Coco Crisp gave the Indians their first two runs with a two-run home run in the second inning off of starter Buck Farmer. The Tigers would promptly tie the game on a two-run homer by J.D. Martinez in the bottom half of the inning.

In the fifth, an RBI double by Jason Kipnis and a sacrifice fly by Mike Napoli put the Tribe back on top 4-2. The Tigers answered once again with a Miguel Cabrera RBI single in the bottom half to make it 4-3.

Roberto Perez homered for the Indians in the top of the top of the seventh, and Cabrera answered with another RBI single in the bottom half to keep it within one run at 5-4.

The Indians tacked on another insurance run in the eighth on three consecutive two-out singles by Crisp, Rajai Davis, and Perez. Carlos Santana then hit what should have been the final out of the eighth inning, but J.D. Martinez botched the catch, allowing the Indians’ seventh run to score.

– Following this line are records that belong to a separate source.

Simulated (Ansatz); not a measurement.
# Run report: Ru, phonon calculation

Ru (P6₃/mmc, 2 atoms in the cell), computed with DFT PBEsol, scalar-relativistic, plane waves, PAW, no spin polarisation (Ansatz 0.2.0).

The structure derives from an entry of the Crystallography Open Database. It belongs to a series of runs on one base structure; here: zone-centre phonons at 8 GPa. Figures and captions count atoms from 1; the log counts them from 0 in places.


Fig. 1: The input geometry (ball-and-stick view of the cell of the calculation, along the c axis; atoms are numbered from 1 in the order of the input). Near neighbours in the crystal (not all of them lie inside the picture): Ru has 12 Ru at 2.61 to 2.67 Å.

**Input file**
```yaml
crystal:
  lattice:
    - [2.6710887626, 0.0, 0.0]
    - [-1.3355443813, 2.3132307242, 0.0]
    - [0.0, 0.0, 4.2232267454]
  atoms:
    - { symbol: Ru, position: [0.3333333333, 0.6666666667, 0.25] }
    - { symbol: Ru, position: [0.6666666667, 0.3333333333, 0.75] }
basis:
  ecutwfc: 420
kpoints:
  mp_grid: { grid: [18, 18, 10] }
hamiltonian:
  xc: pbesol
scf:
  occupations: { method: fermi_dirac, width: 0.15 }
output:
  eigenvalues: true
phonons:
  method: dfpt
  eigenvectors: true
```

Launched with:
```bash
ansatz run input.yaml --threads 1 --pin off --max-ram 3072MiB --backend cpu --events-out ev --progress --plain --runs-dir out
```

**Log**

Cody Allen shut the Tigers down in the bottom of the ninth, protecting the 7-4 lead for his 30th save of the season.

The last time the Indians won the AL Central, their starting lineup featured a 28-year-old Victor Martinez, a 25-year-old Jhonny Peralta, a 24-year-old Grady Sizemore, and a 26-year-old CC Sabathia. It’s been a long time.

The American League playoff picture still isn’t set yet, so the Indians will be intently watching the final week of the season to see who will be their playoff opponent.